In two rooms of Palazzo Clementino in the Musei Capitolini, next to the Medagliere, a precious selection of over 660 polychrome marbles from the Imperial age from the Collezione Capitolina and the Fondazione Dino ed Ernesta Santarelli. Thanks to a ten-year free loan, the exhibition offers a view of the immense quantity of stones imported to Rome: a unique opportunity to retrace, through shapes, colours and patterns, the millennial history of the capital from an artistic but also socio-cultural, political and economic point of view. The use of polychrome marble was a key feature of Roman architecture in the imperial age.

The exhibition is divided into two rooms. In the first room there are 82 polychrome fragments from the Santarelli Foundation; the other houses two pairs of samples, one from the early 19th century with 422 pieces, also from the Foundation, and the other from the Collezione Capitolina, begun in the second half of the 19th century by the Gui family and consisting of 288 tiles. In the same room there is also a head of Dionysus mounted on an unrelated female bust (consisting of eight different types of marble and a selection of marble working tools from the Fiorentini workshop). A documentary, curated by Adriano Aymonino and Silvia Davoli, is projected in a loop, tracing the history of these materials that arrived in Rome in relation to the expansion policy of the empire.

The exhibition aims to recount the close connection between the presence of non-native materials in the city of Rome and the political, economic and geographical expansion of the ancient Roman Empire, tracing territories and geographical networks through history and memory. In fact, since the great roads of the empire started from the centre of the ancient city, the location of the marbles reflects the cardinal directions from which they arrived in Rome. The result is an instructive glimpse of the civilisations most familiar with marble working at the time of the Roman conquest.

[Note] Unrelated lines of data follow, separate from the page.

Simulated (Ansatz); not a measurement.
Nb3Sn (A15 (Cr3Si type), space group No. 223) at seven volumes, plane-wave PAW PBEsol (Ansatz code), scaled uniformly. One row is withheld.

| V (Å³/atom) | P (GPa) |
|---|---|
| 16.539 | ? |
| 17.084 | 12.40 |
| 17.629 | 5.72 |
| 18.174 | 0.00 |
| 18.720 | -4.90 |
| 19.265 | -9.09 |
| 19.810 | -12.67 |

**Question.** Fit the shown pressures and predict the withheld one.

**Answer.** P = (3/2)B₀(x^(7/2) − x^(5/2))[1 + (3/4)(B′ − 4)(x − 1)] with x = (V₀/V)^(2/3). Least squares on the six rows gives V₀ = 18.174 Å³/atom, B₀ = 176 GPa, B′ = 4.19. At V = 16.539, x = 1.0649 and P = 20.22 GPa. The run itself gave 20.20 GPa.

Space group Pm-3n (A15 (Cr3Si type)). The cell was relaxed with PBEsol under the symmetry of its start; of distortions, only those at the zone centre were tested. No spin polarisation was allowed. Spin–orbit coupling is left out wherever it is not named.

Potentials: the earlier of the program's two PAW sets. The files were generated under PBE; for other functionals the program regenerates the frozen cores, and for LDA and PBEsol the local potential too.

The use of some coloured marbles dates back to the Neolithic or late Bronze Age, such as the hard green serpentine. In Egypt the pharaohs exploited different qualities and their last dynasty, the Tolomei (305 - 30 BC), extended the repertoire with porphyry and alabaster, which would later be appreciated in Rome. Here the rejection of luxury prevailed for a long time, preferring ideas and materials drawn from tradition. The introduction of some coloured marbles dates back to the Republican period, such as giallo antico and pavonazzetto, while their diffusion is linked to the Emperor Augustus. The largest assortment of coloured marbles dates back to the Flavians (69-96 AD). Many quarries became imperial with the Antonini, who increased the number of non-Italian quarries. The colours were enlivened by polishing, grease or wax and had to correlate with paintings and decorations, almost all of which have been lost.

Extraction, processing and transport required a large number of workers, who had to be well trained and disciplined. It is possible that Augustus and his successors deliberately wanted to finance these activities also in order to promote ethnic and social amalgamation within the enormous extension of the empire, wanting to involve the conquered peoples economically. The costs were comparable to those of military campaigns and they must have had appropriate motives. But the reason is not entirely clear. It has been interpreted as a desire for luxury, an increase in tax revenue and a symbolic representation of imperial extension.

The gradual military, political, administrative and economic dissolution in the West, which corresponds to the High Middle Ages, saw the majority of quarries close and subsequently a strong tendency to reuse ancient materials. A new art developed, which made original use of coloured marble. Floors with slabs re-used whole or broken up to form geometric patterns became widespread. The colours of some ancient marble echoed in Romanesque and Gothic architecture, in Tuscany and other regions, facades and bell towers streaked with white and red (or green), imitating porphyry and serpentine, as did, more precisely, 14th-century painting.

In the most organic revival of antiquity, the Renaissance, we see a contradictory and overlooked fact: the vivid colours of Rome were faded or reinvented. A change is due to the maturity of Raphael, in the Vatican Rooms, starting with the Fire Room (1514-1517), where several coloured stones are appropriately painted. In the mid-16th century, marble marquetry developed in Florence (from 1588 with the Opificio delle Pietre Dure), which seems to have been reflected in Bronzino's style. Paintings on slate and later on other stone qualities also spread.

The vivid colours of Rome soon triggered a cliché: they were excessive, corrupting the measured Greek simplicity. It is an idea that resurfaces in the history of art, in judgments of Mannerism and Baroque as degenerations of Renaissance balance. In the early Renaissance, those colours must have been better than they are now, especially in the marble, which had not suffered centuries of stripping, nor the action of pollution. Yet so many images of the city show them faded, all the way to Neoclassicism and beyond. It may be that this 'filter' served to make the images from the past credible, as something similar is seen in cinematic flashback, often in black and white or with altered colours. Such alterations may have helped to use the artistic image as a time machine.